When your company puts a pleasure house at the disposal …

When your company puts a pleasure house at the disposal ...

Although you would expect that all expenses a company makes are deductible professional expenditure, the tax authorities can disallow such expenses because the company has no professional intentions with them. Putting a house at the disposal of staff or directors is such a controversial case.

A house in a company

When you buy a house as a private individual, you do not have much tax deductions: you cannot depreciate the building, you cannot deduct maintenance costs. Best case, you can have a tax deduction when you have a mortgage loan.

On the contrary, companies do have these deductions (e.g. investment deduction for a loan, depreciations,  ..). At least when the company has the intention to acquire professional income with these investments and expenses.

Expenses are only deductible when they meet certain conditions. You should be able to prove them. They should be legal. And there is also the intentionality condition: you made the expenses in order to obtain professional income. This goes for both individuals and corporations.

If you buy the house you live in via your company, there is a good chance that the tax authorities will disallow these expenses since the company does not wants to obtain income with this purchase, but only wants to grant you a benefit.

If your house is your salary

Salary for directors or staff is a deductible professional expense, no doubt about it. There is also case law stating that the expenditure made by a company in order to provide a taxable benefit in kind to its director or staff, is deductible. Let's think about the company car, cell phone, .. The company provides these benefits as a remuneration for labor services. Hence as salary. And subsequently these costs are deductible.
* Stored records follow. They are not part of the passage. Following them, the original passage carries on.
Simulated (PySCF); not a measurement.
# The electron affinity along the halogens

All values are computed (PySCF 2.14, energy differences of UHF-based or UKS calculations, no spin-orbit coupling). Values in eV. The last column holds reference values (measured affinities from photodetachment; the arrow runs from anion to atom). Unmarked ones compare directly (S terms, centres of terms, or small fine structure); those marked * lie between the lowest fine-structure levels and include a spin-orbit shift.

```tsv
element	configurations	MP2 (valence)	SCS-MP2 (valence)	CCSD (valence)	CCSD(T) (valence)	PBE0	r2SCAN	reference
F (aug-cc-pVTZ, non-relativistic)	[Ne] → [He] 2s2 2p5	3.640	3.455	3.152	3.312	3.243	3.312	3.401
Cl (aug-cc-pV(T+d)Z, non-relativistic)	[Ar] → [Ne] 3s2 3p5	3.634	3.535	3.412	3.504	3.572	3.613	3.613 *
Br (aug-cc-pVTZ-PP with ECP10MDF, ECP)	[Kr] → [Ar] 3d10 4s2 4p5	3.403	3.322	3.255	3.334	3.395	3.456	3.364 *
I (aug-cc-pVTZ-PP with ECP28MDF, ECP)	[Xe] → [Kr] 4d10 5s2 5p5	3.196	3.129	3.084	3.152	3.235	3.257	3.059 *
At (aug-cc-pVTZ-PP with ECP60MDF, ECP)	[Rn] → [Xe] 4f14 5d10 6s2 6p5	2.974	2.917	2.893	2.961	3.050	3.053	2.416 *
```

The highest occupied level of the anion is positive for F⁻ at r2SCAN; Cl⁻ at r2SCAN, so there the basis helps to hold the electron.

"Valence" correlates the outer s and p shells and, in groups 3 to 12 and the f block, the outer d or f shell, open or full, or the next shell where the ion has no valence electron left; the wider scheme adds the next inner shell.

A house is financially clearly of another size than a cell phone, but the line of thinking goes also for your company putting a house at your disposal as a compensation for your labor services;  you pay taxes on the benefits in kind and the costs related to the house are deductible.

That's the theory, but the tax authorities make it quite difficult in these situations. In most cases they reject the deduction because the taxable person cannot prove that the house is put at the disposal in return for effectively provided labor services. If you indeed obtain a salary, and suddenly you receive free housing, then the proof is a lot harder to provide.

Pleasure houses

Don't get carried away: pleasure houses in the tax sense are immovable goods where a company can invite its staff or customers in order to stay there, such as hotels and holiday houses.

The article on professional expenses states that such expenses are only deductible when they were made in order to obtain professional income. But for certain expenses the law foresees that they are not deductible. Hunting and fishing expenses or expenses for pleasure boats are never deductible. And also pleasure houses are in the list of disallowed expenses.

But in tax matters the words 'always' and 'never' not really exist... there are exceptions. It is evident that e.g. a distributor of pleasure boats has expenses related to please boats .. which are deductible.

These disallowed expenses are also deductible when they are included in the taxable salary of the staff or directors which benefit from the advantage. In case a company provides the use of a pleasure boat, the expenses are deductible ... when a benefit in kind is taxed in the hands of the staff.

This seems the same as described above for a house, but there is one difference: in the last legal article on pleasure boats and pleasure houses nothing is mentioned about the link between the expenses and obtaining professional income. There is mentioned that in case a taxable income is reported in the hands of the beneficiary, there is automatically deductibility in the hands of the provider of the benefit in kind.

So when I have the use of a holiday house which belongs to my company, I only have to pay taxes on the benefit in kind and deductibility for the company is OK. But if I obtain the use of a normal house where I have my principle place of dwelling, I should prove that there is an actual service for which I am compensated. And that is discrimination.

Also for holiday houses the normal rules apply

The Constitutional Court was recently confronted with this question and they don't see the problem. Or in other words, they make a reasoning according to which there is indeed no discrimination. According to the Court, contrary to what the tax payer states, there is no automatism between the taxable income linked to a holiday house, and the deductibility of the expenses. The intentionality condition remains applicable.

Also for holiday houses and hotels you have to, next to the fact that it generates a taxable benefit in kind, prove that there is a link between the benefit and the services you provided. And that proof is, both towards the tax authorities and the courts, not that simple.